Wednesday, August 26, 2015

When the cuckoo sings

It’s been a Japan kind of month. Months after I travelled there, I was called upon to file the story, and the days of August went in remembering, reading, dwelling... and it seemed fitting to have a haiku by the master himself on my header. Matsuo Basho was the man who created the three-lined haiku as we know it today. With the country so much on my mind, I picked up to read Jane Hirshfield’s The Heart of Haiku, and then a long piece on Basho in the National Geographic... it was poignant.

Even in Kyoto,
how I long for Kyoto
when the cuckoo sings
–Matsuo Basho (trans. Sam Hamill)

This haiku, however, has haunted me for a while. What is to be done with this nameless angst? Even in Kyoto the poet longs for Kyoto... what then is Kyoto? Is it an amalgam of every single sight, smell, taste experienced here? Is it an idea, a memory? How does one merge with Kyoto, how to slake this longing? How to hug all of Kyoto?

It happened to me once in Sikkim. We were winding down the hill with the river Teesta flowing by. We wanted pictures and the driver was obliged to drive on for a few kilometres before we came to a suitable vantage point. One spot that gave us a decent glimpse of the hills, the forests and the winding river. I was suddenly so impatient with it. I wanted to soar over the landscape, merge with every blade and drop... I wanted to become the valley and here I was, frustrated, limited to one little fenced off spot, straining to absorb it all.

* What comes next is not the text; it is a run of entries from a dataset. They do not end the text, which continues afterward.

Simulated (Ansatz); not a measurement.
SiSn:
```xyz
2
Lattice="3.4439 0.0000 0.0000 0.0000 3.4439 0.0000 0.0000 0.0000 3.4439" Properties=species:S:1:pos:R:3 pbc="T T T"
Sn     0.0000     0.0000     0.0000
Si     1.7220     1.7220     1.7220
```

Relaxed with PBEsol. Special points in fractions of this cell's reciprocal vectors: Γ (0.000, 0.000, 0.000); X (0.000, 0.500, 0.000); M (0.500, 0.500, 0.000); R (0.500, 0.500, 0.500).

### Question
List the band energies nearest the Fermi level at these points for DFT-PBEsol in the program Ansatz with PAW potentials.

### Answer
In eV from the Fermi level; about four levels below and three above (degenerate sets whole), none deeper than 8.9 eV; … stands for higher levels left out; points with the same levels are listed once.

This, I imagine, is the limitation of our sense perceptions. We can see the tree, but only one side of it, not what’s behind it. We cannot know it, we cannot become it – with this apparatus. We cannot know the tree, even if we have every cell of it under a microscope; we cannot know it in this way.

And so, although content with our little pockets of life, once in a while, when the cuckoo sings, we long for Kyoto.

Sunday, August 16, 2015

Srimanthudu

Just back from Srimanthudu. It got good reviews and P decided this was the last chance she was going to give Mahesh Babu. As it turned out, ‘Prince’ redeems himself with an earnest, genuinely heroic role after that string of hero-valiant, seeti-maar, misogynist rubbish.



A nice story with a conscience, I was happy with most things about Srimanthudu, including the time they took to establish the hero’s dissatisfaction with the wealth his family urges him to enjoy. Like Siddhartha Gautama, a whiff of the outside world is enough to lure Harsha into trying to ease other people’s troubles. They’re family, he tells his father repeatedly, and he means it. A man with a capacity to adopt – truly adopt – an entire village. I found him inspirational.

I was less than enthralled with the numerous fight sequences and thoroughly disgruntled with the last one, a final confrontation with a barrage of menacing villains which should exhibited more brains than it did. Also a bit shocked that the resolution to the problem involved murder and arson!

Also, I wish I could have brought myself to like Shruti Hassan, because for once, here was a female lead with a story, a purpose and a mission. However, I found the actor’s puckered-lips reactions to every situation extremely distracting. (Why, why do they mess with the faces creation gave them?) Plus, I’m not a big fan of Tollywood’s female dubbing artistes, who can manage to ruin any talking part at all.

The Telugu industry is having a good run, isn’t it! 

Wednesday, August 05, 2015

So it is

Broadband internet has been maddeningly erratic for the past three weeks. We have registered our complaint on at least four occasions with innumerable follow-up calls. They came again today and tinkered with a variety of options.
It seems to have worked. I've had uninterrupted connectivity for more than three hours now. The World of the Internet is open to me and, as it happens, I've nowhere to go.